They backed plan over more aggressive options

The Dallas Morning News, December 30, 1999
By Lee Hancock

Negotiators backed using tear gas against the Branch Davidians because they were powerless to prevent it and feared that tacticians would otherwise be allowed to "throw it in," a top negotiator said after the standoff. Internal records obtained by The Dallas Morning News indicate that the bureau's tactical experts began lobbying for the use of CS gas in early March, even sending a formal plan to the White House.

Two weeks later, negotiators concluded that punitive paramilitary tactics had killed negotiations, Gary Noesner, FBI negotiation coordinator in the first half of the siege, said in a confidential 1993 interview.

On March 22, he said, negotiators submitted their own plan that included gassing the compound.

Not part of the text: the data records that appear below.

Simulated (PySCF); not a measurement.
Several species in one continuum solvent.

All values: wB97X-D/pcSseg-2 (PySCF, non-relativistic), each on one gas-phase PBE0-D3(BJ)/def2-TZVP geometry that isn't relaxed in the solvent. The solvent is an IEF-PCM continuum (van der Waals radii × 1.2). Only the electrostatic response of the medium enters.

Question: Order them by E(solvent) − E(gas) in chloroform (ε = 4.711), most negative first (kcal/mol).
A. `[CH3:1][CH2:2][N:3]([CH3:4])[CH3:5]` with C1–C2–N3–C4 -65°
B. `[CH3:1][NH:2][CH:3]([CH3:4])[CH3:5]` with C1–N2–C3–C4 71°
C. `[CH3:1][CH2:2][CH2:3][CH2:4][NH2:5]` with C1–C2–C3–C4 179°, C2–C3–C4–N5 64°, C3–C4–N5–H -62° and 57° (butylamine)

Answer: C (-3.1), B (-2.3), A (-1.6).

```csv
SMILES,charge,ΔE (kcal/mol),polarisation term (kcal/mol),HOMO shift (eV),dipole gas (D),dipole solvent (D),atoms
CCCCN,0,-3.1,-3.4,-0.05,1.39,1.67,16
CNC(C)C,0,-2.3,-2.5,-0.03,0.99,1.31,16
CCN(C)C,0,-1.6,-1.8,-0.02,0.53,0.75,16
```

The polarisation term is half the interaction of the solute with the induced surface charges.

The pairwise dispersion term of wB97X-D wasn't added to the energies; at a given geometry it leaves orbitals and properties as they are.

"This showed a clear realization . . . that the negotiations were basically over. They knew they were at an impasse," Agent Noesner said. "They recommended that tear gas be used because they realized this was going to happen anyway and they wanted to control it, to use it with leverage in the negotiations. The tactical interests just wanted to throw the gas in."

Their proposal became the blueprint for the plan approved by Washington.

"It would be allowed to work by letting them sit in it. The idea was to increase pressure but not in a way to provoke a violent response," recalled Agent Noesner, who left Waco shortly after the recommendation and was replaced by longtime FBI negotiator Clint Van Zandt.

Attorney General Janet Reno was reluctant to approve using gas. She sought military advice and ordered Webster Hubbell, who was an associate attorney general at the time, to get the negotiating team's assessment.

Mr. Hubbell called April 15 and spoke to Byron Sage, an Austin FBI agent who worked for Jeff Jamar, the bureau's Waco commander.

In a 1993 FBI interview, Mr. Hubbell said the agent told him that there had never been real negotiations and that more talks would be fruitless.

Mr. Sage recently disputed that. "I never said negotiations were abandoned or at a total impasse," he said, noting that commanders waited a month to use gas after negotiators endorsed it. "We had reached a point where they had pared back to a fighting trim."

Mr. Van Zandt recently said he was not surprised that the call was routed to

Mr. Sage. "I probably would've told him a lot different."

"When anyone from Washington asked who should we talk to, Jamar strongly suggested Sage because he would speak the company line," Mr. Van Zandt said.

"I don't say he was Jeff Jamar's man in a negative sense. But Jamar trusted him and knew he'd be working for Jamar when this was all over."

As the plan took final shape, Mr. Van Zandt said, he warned "whoever would listen" that it was too risky and wouldn't work. "That fell on deaf ears. I said we're playing into Koresh's prophecies. We're doing what he wants." Shortly before gassing began April 19, Mr. Van Zandt said, he told the negotiators what was coming. "It was a very deep, sobering time."

Mr. Sage, who is retired and has recently become a high-profile defender of FBI actions, said, "I don't remember anyone jumping up and disagreeing. "Hindsight is 20/20," he said. "We all agreed that we had reached a point where we would try to force the issue. If that meant the exercise of some force, then tear gas was the lowest level of force available."

FBI tanks began spraying in powdered CS gas at 6 a.m. April 19. In the approved plan, agents could respond to gunfire by lobbing in gas canisters or firing back if need be. But demolition of the building was not to begin for at least 48 hours.

But by 10 a.m., FBI hostage rescue team commander Dick Rogers was short on gas and patience. He later told prosecutors that he expected complete surrender "within an hour." After conferring with Mr. Jamar, he ordered tanks deep into the building.

Minutes after tanks flattened a rear area and drove completely through the compound, fires erupted in three separate places. FBI bugs - which had captured voices of Branch Davidians discussing spreading gas that morning - picked up yelled instructions to light fires.

Government investigators concluded that sect members set the fires.